PhD Oral Exam - Mohamed Elsayed Awad Mohamed, Electrical and Computer Engineering

Enhanced Video Tracking Based on Fusion of Visible and Infrared Images


Date & time
Monday, September 8, 2025
1 p.m. – 4 p.m.
Cost

This event is free

Organization

School of Graduate Studies

Contact

Dolly Grewal

Accessible location

Yes

When studying for a doctoral degree (PhD), candidates submit a thesis that provides a critical review of the current state of knowledge of the thesis subject as well as the student’s own contributions to the subject. The distinguishing criterion of doctoral graduate research is a significant and original contribution to knowledge.

Once accepted, the candidate presents the thesis orally. This oral exam is open to the public.

Abstract

Video tracking is the process of automated identification, localization, and continuous monitoring of objects of interest throughout consecutive video frames. Video tracking is core of many cutting-edge vision applications such as surveillance systems, autonomous vehicles, augmented reality, robotics, and human-computer interaction. However, reliance solely on visible (RGB) imagery introduces significant challenges, including poor visibility, low illumination, occlusion, and appearance variations. To overcome these challenges, fusion of RGB with thermal infrared (TIR) data has been explored to leverage complementary modality information for improved tracking performance under challenging conditions.

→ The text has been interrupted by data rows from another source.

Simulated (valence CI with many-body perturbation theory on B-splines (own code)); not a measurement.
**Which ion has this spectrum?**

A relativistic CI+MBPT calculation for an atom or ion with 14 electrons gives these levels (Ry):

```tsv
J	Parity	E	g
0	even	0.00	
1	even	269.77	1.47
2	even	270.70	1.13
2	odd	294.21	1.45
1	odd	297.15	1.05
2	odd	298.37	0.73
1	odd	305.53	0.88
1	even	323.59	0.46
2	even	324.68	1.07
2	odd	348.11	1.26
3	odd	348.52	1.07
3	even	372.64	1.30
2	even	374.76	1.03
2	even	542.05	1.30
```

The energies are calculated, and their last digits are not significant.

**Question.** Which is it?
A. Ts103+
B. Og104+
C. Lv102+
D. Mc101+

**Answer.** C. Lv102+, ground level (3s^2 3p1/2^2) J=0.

Many existing RGB-Thermal (RGB-T) trackers use deep learning (DL) methods for strong object feature representation. However, despite their superior performance, these tracking methods mostly rely on dual-branch architectures, complex fusion modules, or external teacher-student frameworks, leading to increased model size and significant training overhead. To address this problem, this thesis proposes unified RGB-T tracking schemes that enhance conventional RGB trackers without altering their network architectures or significantly increasing the computational complexity.

In the first part of the thesis, a novel pixel-level fusion network, symmetric bidirectional dynamic fusion (SBiDF), is introduced. SBiDF enhances RGB inputs by dynamically integrating TIR data at the pixel level prior to tracking, utilizing modality-specific autoencoders, dynamic convolutional filtering (DCF) blocks, and an output fusion module. The DCF blocks perform adaptive, bidirectional, content-aware enhancement, enabling balanced cross-modal refinement. Importantly, SBiDF generalizes effectively beyond TIR to additional modalities such as depth and event data, providing superior tracking accuracy and broad applicability without modifying the tracker architecture.

The second part of the thesis presents a novel learning-based framework, multi-level self-distillation (MSD), adapting a single-stream RGB tracker to the RGB-T setting through advanced training strategies rather than architectural changes. MSD integrates RGB and TIR data via a shared backbone guided by self-supervised contrastive and modality-gap alignment losses alongside supervised focal and modality-specific losses.

Extensive evaluations are performed to demonstrate that SBiDF and MSD provide performance superior to that of state-of-the-art tracking methods in terms of robust accuracy, simplified implementation, and enhanced computational efficiency, making them highly practical for real-world applications.